President Biden will summon dozens of world leaders Thursday and Friday for a virtual climate change summit aimed at securing historic cuts in pollution, but some key stakeholders, chiefly China and Russia, will likely be logging on with their own competing agendas and may try to use the meeting as an opportunity to back the U.S. into a corner.
The unwieldy guest list — by far the most varied and ambitious Mr. Biden has assembled since taking office — includes Chinese President Xi Jinping and Russian President Vladimir Putin and wild cards such as Brazilian President Jair Bolsonaro and Turkish President Recep Tayyip Erdogan, who may have mixed feelings about whether to make Mr. Biden’s pet project a success.
With Washington and Beijing having agreed over the weekend to cooperate in principle on climate issues, the stage seemingly is set for Mr. Biden to lock in emissions reduction pledges from his fellow world leaders that far exceed those President Obama achieved with the 2015 Paris climate accord. President Trump withdrew from the Paris pact in 2017, leaving Mr. Biden to pick up the pieces four years later and attempt to reassert America’s role on climate change.
But specialists warn that Mr. Biden may be misreading the situation and could be putting the U.S. in a vulnerable position. In a rush to secure Democrats’ priorities on aspects of the Green New Deal and demonstrate international leadership on the environment, they say, the president could hand a major victory to China, which has been reluctant to make specific climate pledges as it prioritizes its need for strong economic growth.
At the same time, Russia’s economic future hinges in part on melting Arctic ice opening up new maritime routes, meaning the Kremlin also has mixed priorities and may not be motivated to stand shoulder to shoulder with the U.S. as a moral leader on climate change. Throw in some tit-for-tat sanctions that Washington and Moscow lobbed at each other last week, and Mr. Putin’s agenda may be even harder to predict.
Against that backdrop, some analysts say, Mr. Biden’s summit appears less about rallying the world to action and more about providing a justification for liberal environmental policies at home.
“The Biden team [is] really interested in the domestic transformation of this economy and saying they’re working with other countries on climate change is an excuse to do that,” said James Carafano, a national security and foreign policy expert at the conservative Heritage Foundation. “This is kind of nonsensical, this strategy of the administration: Compete where we must, cooperate where we can [with adversaries]. The nonsense of that is that everything we need to cooperate on, the Chinese and Russians are on the opposite side.
“What does China want on climate change? They want the entire world to be dependent on green energy that’s linked to supply chains they control,” he said.

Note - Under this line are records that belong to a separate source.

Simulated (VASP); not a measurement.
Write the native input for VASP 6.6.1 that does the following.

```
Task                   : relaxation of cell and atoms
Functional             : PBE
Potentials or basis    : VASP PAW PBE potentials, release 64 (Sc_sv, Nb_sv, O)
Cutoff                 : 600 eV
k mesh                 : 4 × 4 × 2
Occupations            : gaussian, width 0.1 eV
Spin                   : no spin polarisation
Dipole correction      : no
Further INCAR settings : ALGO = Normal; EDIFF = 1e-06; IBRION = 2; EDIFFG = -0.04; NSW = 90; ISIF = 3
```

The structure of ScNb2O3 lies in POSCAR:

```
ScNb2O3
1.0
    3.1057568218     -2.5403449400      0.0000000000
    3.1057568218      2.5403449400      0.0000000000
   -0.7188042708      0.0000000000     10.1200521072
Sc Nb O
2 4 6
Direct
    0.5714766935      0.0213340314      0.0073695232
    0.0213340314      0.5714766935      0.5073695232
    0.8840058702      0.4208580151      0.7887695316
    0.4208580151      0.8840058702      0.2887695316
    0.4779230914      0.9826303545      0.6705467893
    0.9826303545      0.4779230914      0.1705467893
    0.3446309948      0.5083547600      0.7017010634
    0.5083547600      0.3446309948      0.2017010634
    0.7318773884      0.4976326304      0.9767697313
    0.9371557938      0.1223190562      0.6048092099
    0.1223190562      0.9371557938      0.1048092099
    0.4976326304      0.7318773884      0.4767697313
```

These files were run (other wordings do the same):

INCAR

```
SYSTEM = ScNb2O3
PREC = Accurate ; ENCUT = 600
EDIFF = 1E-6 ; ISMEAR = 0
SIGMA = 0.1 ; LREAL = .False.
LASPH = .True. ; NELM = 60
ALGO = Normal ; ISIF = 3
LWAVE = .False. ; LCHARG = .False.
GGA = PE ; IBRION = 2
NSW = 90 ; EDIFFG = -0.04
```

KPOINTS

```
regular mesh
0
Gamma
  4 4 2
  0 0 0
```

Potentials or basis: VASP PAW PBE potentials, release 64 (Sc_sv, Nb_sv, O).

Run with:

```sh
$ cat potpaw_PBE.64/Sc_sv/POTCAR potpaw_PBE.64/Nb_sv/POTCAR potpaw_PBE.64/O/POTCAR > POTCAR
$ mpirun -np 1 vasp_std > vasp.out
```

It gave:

Mr. Biden’s environmental agenda, Mr. Carafano said, could strengthen China’s economic footprint around the world as the country manufactures and dominates markets for wind turbines, solar panels, car batteries and other renewable energy materials.
For Mr. Biden, the summit risks an outcome with countries dismissing the sweeping climate promises he seeks or spending more time pressing the U.S. to help fund their climate goals. Even U.S. allies such as India, the world’s third-largest emitter of greenhouse gases, have balked at more ambitious climate targets and argue that the U.S. and the world’s developed industrial powers should take the first painful steps.
Mr. Biden and his Democratic Party are eager to move the U.S. away from fossil fuels and toward renewable energy, and the president will likely lay out a set of targets at the virtual summit. Those goals are expected to be even more far-reaching than the U.S. commitment under the Paris Agreement to cut its greenhouse gas emissions by at least 26% by 2025.
The White House is also banking on Mr. Xi to ramp up China’s commitments. Under the Paris deal, Beijing agreed to cap its emissions by 2030, a weak promise that critics said allowed China to do little while the U.S. began to dramatically reshape its energy sector.
‘Seriousness and urgency’
China and the U.S. are the world’s top two polluters, followed by India and Russia. The European Union also is in the top five, and its member states typically act in concert on climate goals.
Although it’s unclear exactly what the goals from the summit will be, specialists say it’s naive for Washington to believe it has much leverage. They also say it would not be wise to use other foreign policy issues, such as the massing of Russian troops on the Ukrainian border or China’s rampant human rights violations, as bargaining chips in climate talks.
“The most important thing is to not fall into the trap of thinking they would lower emissions for us,” said John Conger, former principal deputy under secretary of defense (comptroller) at the Pentagon, who now runs the Center for Climate and Security.
“They would do it because it’s in their own self-interest. They’re not going to do it for the sake of somebody else.
“As we contemplate that dynamic, fundamentally it’s good for everybody to lead by example and it’s good for everybody to reduce emissions,” he said. “But you’re not going to be able to make them do it. You’re not going to be able to negotiate them” into doing it.
The White House has invited 40 world leaders to the summit. Mr. Xi has not indicated whether he will address the virtual gathering, although both sides have said the fight against climate change is one of the few areas where Washington and Beijing might find common ground.
After two days of meetings in Shanghai over the weekend, White House climate envoy John Kerry and Chinese counterpart Xie Zhenhua released a joint statement that promised long-term cooperation on the issue. The two nations, the statement said, “are committed to cooperating with each other and with other countries to tackle the climate crisis, which must be addressed with the seriousness and urgency that it demands.”
Russia’s Mr. Putin, meanwhile, is headed to the meeting with an entirely different set of priorities. Some analysts say Moscow benefits from some degree of climate change because melting sea ice is opening up new shipping lanes, including Mr. Putin’s prized Northern Sea Route, meaning Russia’s approach is likely to be much more nuanced than those of the U.S., the European Union and perhaps even China.
Russia’s economy also depends heavily on its immense energy and mineral resources, and any sharp reduction in global demand for fossil fuels is probably not on Mr. Putin’s agenda.
The Kremlin confirmed Monday that Mr. Putin will speak at the event and “will outline Russia’s approaches in the context of establishing a broad international cooperation geared to reverse negative impacts of global climate change.” The announcement offered no details of what commitments the Russian leader will make.
Melting ice in the Arctic may benefit Russia economically as shipping lanes open, but the transformation comes at a cost.
“The opening of the Northern Sea Route is an economic opportunity for them, although it also makes accessible a long, vulnerable coastline,” Mr. Conger said. “It’s both an opportunity and a risk. But they have to be thinking about some of these dynamics: Does this change things to our advantage?”